Skip to content

Checkmk Agent Integration

Goal: Have a Checkmk site monitor a Windows host through NSClient++ — pulling an agent dump that looks and behaves like the official Checkmk agent, complete with system sections, local checks, MRPE entries, and scheduler-driven cached results.

Tip

This scenario is for connecting NSClient++ to an existing Checkmk site (open-source or commercial). If you already have nscp deployed for NRPE or NSCA, you can layer Checkmk on top without removing those — they're separate listeners.
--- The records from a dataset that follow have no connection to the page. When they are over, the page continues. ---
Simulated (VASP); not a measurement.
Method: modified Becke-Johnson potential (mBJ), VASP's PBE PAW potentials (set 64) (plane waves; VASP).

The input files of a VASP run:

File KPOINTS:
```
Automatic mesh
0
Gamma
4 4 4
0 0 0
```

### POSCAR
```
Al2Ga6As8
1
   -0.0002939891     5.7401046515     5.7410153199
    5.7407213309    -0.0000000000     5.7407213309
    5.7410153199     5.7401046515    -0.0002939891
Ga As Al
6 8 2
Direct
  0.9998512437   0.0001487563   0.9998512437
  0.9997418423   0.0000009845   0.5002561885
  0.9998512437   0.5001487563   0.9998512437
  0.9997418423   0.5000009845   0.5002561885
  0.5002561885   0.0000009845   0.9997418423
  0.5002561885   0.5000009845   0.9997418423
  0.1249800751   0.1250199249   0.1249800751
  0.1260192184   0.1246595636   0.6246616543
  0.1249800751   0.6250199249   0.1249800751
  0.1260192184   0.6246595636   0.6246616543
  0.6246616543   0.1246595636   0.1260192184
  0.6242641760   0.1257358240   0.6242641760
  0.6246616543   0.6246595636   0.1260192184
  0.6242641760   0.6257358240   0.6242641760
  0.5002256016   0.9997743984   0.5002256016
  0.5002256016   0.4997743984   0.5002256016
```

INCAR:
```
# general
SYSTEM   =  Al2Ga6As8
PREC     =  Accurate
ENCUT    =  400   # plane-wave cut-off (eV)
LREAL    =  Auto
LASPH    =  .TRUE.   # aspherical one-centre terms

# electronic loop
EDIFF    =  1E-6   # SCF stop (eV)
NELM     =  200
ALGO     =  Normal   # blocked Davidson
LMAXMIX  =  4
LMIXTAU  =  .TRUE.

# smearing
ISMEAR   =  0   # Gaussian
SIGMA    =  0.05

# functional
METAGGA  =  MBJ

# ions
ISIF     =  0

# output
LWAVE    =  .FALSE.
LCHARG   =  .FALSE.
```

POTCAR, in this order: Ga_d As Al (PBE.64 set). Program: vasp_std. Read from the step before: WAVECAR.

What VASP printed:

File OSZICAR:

How Checkmk Talks to the Agent

Checkmk's agent protocol is active and pull-style: the site opens a TCP connection to the agent on port 6556, the agent pushes a single text "agent dump", and the connection closes.

Checkmk site ──TCP/6556──► NSClient++ (CheckMKServer)
                                │
                                └─► dumps text payload, then closes:
                                    <<<check_mk>>>
                                    Version: ...
                                    <<<mem>>>
                                    MemTotal: 16382336 kB
                                    ...

The dump is plain UTF-8 text divided into <<<section_name>>> blocks. Checkmk's parser routes each section to the appropriate "check plugin" on the server side (mem, df, services, local, mrpe, etc.).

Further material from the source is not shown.